Netflix CEO Reed Hastings

Netflix Tests New Lower Streaming Price, Gives CEO 50 Percent Raise

Netflix defied the expectations of industry analysts by actually testing out lower prices as the year comes to a close.

At the same time, the Los Gatos, California, video streaming service announced that its top executives would get massive pay hikes as a pat on the back for jobs well done, according to Business Week. CEO Reed Hastings will see his annual paycheck jump 50 percent, to $3 million, plus another $3 million in stock options.

Right now, those stock options are looking pretty good. Hastings led the company’s stock to a 294-point gain in 2013, the biggest increase of any stock on the Standard & Poor’s 500.

The man in charge of Netflix content, Ted Sarandos, will see his own bank account swell by $2.8 million this coming year, with another $2 million in stock options. In other words, the company’s Number Two Man will make almost as much dough as the man who gives him his marching orders.

While many analysts anticipated that Netflix may boost its monthly streaming subscription price of $7.99 in order to pay for more and better content, the company may be headed in the other direction.

The company announced an experimental price structure that would allow subscribers to shell out just $6.99 per month. The only condition is that they will be able to watch only one Netflix stream at a time.

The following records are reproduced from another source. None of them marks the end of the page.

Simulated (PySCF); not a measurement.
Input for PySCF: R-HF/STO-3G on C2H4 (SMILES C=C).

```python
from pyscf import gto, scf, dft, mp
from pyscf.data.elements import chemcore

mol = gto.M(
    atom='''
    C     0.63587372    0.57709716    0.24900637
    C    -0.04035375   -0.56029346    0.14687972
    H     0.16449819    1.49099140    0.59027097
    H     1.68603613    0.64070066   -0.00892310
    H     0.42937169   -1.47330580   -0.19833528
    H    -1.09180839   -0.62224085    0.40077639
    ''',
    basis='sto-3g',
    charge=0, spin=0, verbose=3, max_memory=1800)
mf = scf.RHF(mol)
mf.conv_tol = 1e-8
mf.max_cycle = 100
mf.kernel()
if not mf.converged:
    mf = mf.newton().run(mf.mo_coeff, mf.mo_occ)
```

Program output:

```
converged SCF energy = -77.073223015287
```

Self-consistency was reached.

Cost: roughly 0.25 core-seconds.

Currently, users may watch Netflix movies or TV shows on two devices at the same time. For example, Dad could be watching a Clint Eastwood action flick streamed to the living room TV via a Roku device. At the same time, his teenage daughter could be viewing a Zac Efron movie on her iPad in bed.

That possibility will no longer exist under the $6.99 plan. But, under the new experimental plan, Netflix will offer higher prices for more simultaneous streams. According to NBC News, a $9.99 plan will allow three streams at once.

A Netflix spokesperson said that the new pricing will not initially be offered to all customers, and actually, depending on the results of the experiment, may never be.